CHARLES: Rural electric cooperatives are still around, hundreds of them. In eastern North Carolina, there's Roanoke Electric Cooperative. It serves small towns where main streets sometimes are lined with empty storefronts. Twenty percent of the people here earn less than the poverty level. The Cooperative's president is Curtis Wynn.
CURTIS WYNN: It's an important entity, in an area we're serving where other people have decided to abandon.
CHARLES: When Wynn was a teenager in Florida's panhandle, he thought working for the local electric co-op looked a lot better than what he'd been doing - cleaning big silos to store peanuts. He took over as president of Roanoke Electric 24 years ago, the first African American to run a rural electric cooperative anywhere in the country. And he's on a mission to help his neighbors experience today's new visions.
WYNN: I can see a day when this co-op will have almost every vehicle here will be an electric vehicle.
CHARLES: There's one electric car here now, a Nissan Leaf, hooked up to a special kind of charger that can send power both ways. It can charge the battery or use the battery to power Roanoke's headquarters. Imagine a fleet of electric buses hooked up this way, Wynn says, a huge electricity reservoir storing solar when the sun is shining and releasing it after dark.
WYNN: So we're looking ahead to the day that we will be able to draw on that power.
CHARLES: Pretty cutting-edge stuff here in...
WYNN: Ahoskie, N.C. Yes, sir. Yeah.
CHARLES: Inside the warehouse next door, there are racks of equipment for Wynn's latest passion - connecting homes to high-speed fiber optic Internet. This is just like back in the New Deal, Wynn says, stringing wires to people who need them.
WYNN: No one else would do it then. And no one else seems to want to do it now. And here we are again.
CHARLES: Another big initiative - the cooperative's paying for energy-saving upgrades in its members' homes like Calvin Bond's double-wide mobile home on a gravel road outside the town of Windsor.
CALVIN BOND: They replaced all of their light bulbs with energy efficient bulbs.
CHARLES: Yeah, the LEDs, yeah.
BOND: It's all of those bulbs that they've replaced.
CHARLES: Bond's electric bill used to get up to $500 a month. He was paying hundreds more for propane heating in the winter. Not anymore.
BOND: Everything underneath the house has been replaced - new ductwork, new crossovers and this nice new unit here.

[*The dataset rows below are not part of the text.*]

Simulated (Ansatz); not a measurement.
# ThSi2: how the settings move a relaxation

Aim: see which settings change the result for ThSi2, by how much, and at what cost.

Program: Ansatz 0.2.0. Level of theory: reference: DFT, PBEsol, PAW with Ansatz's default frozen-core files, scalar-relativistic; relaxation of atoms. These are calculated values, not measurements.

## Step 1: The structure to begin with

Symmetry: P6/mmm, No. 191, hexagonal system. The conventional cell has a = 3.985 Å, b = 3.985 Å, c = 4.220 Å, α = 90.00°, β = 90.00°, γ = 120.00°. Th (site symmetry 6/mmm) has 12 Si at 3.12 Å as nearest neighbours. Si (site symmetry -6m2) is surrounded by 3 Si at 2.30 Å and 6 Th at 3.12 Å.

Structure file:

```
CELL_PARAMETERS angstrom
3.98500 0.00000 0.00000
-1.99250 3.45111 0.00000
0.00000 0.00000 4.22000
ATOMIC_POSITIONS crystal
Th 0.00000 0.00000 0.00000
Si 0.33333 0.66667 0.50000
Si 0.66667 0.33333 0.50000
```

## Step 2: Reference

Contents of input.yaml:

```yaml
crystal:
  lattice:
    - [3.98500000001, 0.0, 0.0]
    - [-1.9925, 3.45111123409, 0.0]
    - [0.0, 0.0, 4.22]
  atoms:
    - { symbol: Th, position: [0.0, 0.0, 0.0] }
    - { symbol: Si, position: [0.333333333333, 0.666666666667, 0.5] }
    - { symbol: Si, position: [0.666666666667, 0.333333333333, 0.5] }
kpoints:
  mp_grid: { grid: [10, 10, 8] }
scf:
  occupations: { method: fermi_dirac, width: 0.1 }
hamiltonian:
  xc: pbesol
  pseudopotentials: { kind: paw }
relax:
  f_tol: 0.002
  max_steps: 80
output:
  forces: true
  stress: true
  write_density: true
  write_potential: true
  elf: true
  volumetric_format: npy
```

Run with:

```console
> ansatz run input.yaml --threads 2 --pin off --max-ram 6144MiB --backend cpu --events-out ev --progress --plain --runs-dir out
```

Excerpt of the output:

CHARLES: So this is the heat pump?
BOND: Yes.
CHARLES: So this is now your heating and cooling?
BOND: Heating and cooling, yes.
CHARLES: It's cutting his bills so much Bond can split the savings with Roanoke Electric and they both come out ahead. That's what Curtis Wynn usually emphasizes talking about these programs, that they save money, improve quality of life. But heat pumps on electric cars and fast Internet also are part of most plans for getting off fossil fuels, fighting climate change.
WYNN: Yes, that's exactly what we're doing because it's a sustainable model, and it has - above all, it has an inclusive component to it.
CHARLES: There's this myth, Wynn says, that people with modest incomes don't have much use for electric cars and LED lighting and the latest heating systems. He says we try to dispel that myth all the time.